ANAHEIM – You can say the Ducks’ 11-0-3 run to end the season and subsequent four-game sweep of Calgary in the first round were the result of many factors – from the seamless addition of a veteran scorer in his career season, to the depth in defense and goaltending, to the captain who has been the team’s best player.
All good reasons, and there are more beyond those.
Or you could chalk it up to fairy dust.
At a ceremony last month to celebrate the 10th anniversary of the 2007 Stanley Cup team, Ducks owner Henry Samueli wished for that beloved group to spread some “fairy dust” over the current outfit. Ryan Getzlaf and Corey Perry, two of the three remaining active members from that club, smiled – and apparently took their boss’s command to heart.
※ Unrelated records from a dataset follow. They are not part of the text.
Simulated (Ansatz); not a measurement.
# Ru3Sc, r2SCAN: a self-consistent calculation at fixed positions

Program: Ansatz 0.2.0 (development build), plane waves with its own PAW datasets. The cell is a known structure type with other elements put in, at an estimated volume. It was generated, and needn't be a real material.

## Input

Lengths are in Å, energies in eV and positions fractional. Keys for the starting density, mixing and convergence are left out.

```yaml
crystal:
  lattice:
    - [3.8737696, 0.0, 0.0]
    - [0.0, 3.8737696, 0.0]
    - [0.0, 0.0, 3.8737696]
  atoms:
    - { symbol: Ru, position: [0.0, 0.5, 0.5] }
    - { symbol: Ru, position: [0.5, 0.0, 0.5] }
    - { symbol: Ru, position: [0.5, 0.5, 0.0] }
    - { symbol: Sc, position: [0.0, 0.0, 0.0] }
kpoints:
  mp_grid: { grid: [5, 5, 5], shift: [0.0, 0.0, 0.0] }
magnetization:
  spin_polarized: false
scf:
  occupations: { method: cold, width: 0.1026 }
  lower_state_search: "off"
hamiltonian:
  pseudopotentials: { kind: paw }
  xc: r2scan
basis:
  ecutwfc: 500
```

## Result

The Ducks have yet to lose a game in regulation since that March 12 evening. Who would have thought a home win over Washington – a nice win over the NHL’s top team, but just a win – would serve as the launch pad to a push for the Cup that’s become a little more real?
“It’s just a game but it’s something you can use,” Perry said Tuesday, thinking back to that reunion night. “Looking back, that’s kind of where everything sparked. The way we looked at it, we were just trying to get into the playoffs and make ourselves available for a playoff spot.”
Making the playoffs was merely fulfilling an expectation. Making a Cup run is their hope, even their plan. And a path to the silver chalice unexpectedly became clearer.
To a man, the Ducks don’t want to gaze off into the distance beyond the Edmonton Oilers as Game 1 of this best-of-7 playoff series is Wednesday night at Honda Center. They’re set for a back-and-forth battle with a team on the rise that’s out to show it can contend now as well as in the future.
But they also can’t ignore the fact that Chicago, with its three titles in six years, is no longer in that championship picture. San Jose, the reigning Western Conference champion, is also out. So is Minnesota, despite going all-in for a title run at the trade deadline.
The Ducks know their championship window will one day close. Maybe not until it locks. But, in this pressure-packed moment, it may never be more open.
“I think we’ve always known that,” said Andrew Cogliano, a 10-year winger now going against his original team. “It’s not like you’re not trying. It’s not like you don’t want it. It’s a matter of going out and hopefully doing it. Trying to put your best foot forward every game.”
Young players have made an impact for the Ducks, not only in the regular season but so far in the playoffs. But there are the veterans who know they’re running out of chances. Particularly players such as Ryan Kesler and Kevin Bieksa, who accepted trades to Anaheim with the belief that hoisting a Cup was possible.
“There’s definitely a recognition of that,” said Antoine Vermette, who won with Chicago in 2015. “It’s fun. It’s a situation where you want to embrace. It doesn’t come too many times. I was fortunate enough to start in the league with Ottawa. Every year we’d be in the playoffs and you had a chance to compete.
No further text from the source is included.